P.S. 287 PTA President Edgardo Rivera told Department of Education officials at Wednesday's PTA meeting that parents don't want older children at their Fort Greene school, according to the Associated Press. P.S. 287 is located at 50 Navy St., near the Brooklyn Queens Expressway.
While the New York City Department of Education says it is happy to consider parents' feeling in this matter, the PTA's argument doesn't appear to hold water. P.S. 287 currently shares its building — without complaint — with the High School for Law and Justice, slated to move into the Family Court Building on Adams Street in Downtown Brooklyn this September.
"We are considering P.S. 287 as a long term site for Khalil Gibran International Academy," DOE spokesperson Melody Meyer told the Brooklyn Daily Eagle yesterday.

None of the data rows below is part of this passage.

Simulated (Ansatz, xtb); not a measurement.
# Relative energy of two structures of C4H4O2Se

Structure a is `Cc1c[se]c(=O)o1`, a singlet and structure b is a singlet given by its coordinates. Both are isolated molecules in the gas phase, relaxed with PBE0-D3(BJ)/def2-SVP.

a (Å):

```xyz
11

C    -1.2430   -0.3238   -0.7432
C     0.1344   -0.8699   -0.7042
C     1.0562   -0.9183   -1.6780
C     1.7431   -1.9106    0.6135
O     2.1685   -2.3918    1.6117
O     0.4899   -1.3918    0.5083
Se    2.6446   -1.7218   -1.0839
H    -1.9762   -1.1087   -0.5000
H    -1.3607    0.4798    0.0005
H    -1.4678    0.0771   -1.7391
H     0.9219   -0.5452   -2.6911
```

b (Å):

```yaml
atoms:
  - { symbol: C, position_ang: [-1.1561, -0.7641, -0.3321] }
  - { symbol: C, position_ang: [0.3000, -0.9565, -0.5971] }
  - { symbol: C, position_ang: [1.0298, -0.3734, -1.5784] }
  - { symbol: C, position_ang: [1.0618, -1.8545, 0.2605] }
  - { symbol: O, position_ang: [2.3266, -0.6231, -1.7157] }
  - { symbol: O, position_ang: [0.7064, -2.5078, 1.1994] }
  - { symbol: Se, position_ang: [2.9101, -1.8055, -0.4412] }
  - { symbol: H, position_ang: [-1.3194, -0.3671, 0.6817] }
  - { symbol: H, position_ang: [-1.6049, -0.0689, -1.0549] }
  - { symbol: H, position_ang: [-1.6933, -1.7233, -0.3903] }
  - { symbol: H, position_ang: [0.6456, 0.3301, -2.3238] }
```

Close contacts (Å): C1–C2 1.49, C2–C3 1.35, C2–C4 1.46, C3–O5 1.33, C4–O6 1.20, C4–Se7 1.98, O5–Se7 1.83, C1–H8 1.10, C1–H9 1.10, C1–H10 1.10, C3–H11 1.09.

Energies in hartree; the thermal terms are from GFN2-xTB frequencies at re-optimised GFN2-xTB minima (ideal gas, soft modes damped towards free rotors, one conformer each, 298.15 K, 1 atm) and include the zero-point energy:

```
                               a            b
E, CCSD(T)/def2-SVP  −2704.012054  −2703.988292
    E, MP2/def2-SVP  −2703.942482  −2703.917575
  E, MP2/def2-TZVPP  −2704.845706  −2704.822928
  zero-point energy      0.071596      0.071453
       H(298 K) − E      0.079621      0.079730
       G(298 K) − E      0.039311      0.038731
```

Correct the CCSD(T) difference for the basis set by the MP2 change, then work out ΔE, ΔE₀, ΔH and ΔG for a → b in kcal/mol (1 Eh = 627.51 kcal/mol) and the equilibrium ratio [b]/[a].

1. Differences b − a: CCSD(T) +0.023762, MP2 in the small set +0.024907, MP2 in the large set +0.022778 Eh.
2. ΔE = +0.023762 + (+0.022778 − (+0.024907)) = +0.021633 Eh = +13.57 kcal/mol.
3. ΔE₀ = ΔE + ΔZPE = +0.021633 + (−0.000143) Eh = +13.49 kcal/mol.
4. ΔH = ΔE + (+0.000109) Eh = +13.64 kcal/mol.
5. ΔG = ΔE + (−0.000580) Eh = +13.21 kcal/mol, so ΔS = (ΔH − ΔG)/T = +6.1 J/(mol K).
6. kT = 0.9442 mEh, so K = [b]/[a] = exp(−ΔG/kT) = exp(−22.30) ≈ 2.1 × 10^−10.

She expressed puzzlement with P.S. 287's sudden aversion to older students in the school building. "An important detail has been overlooked," she said. "The school currently shares space with a high school, the Urban Assembly School for Law and Justice, which is moving into the renovated Family Court Building.
"We have been talking with the School Leadership Team since early February," Meyer said. "For two or three weeks there's been no issue; everything was fine until yesterday. The PTA president was part of our conversation from the beginning. He [Edgardo Rivera] invited the Department of Education to the regularly scheduled PTA meeting to answer questions."
PTA President Rivera did not return a call for comment by press time.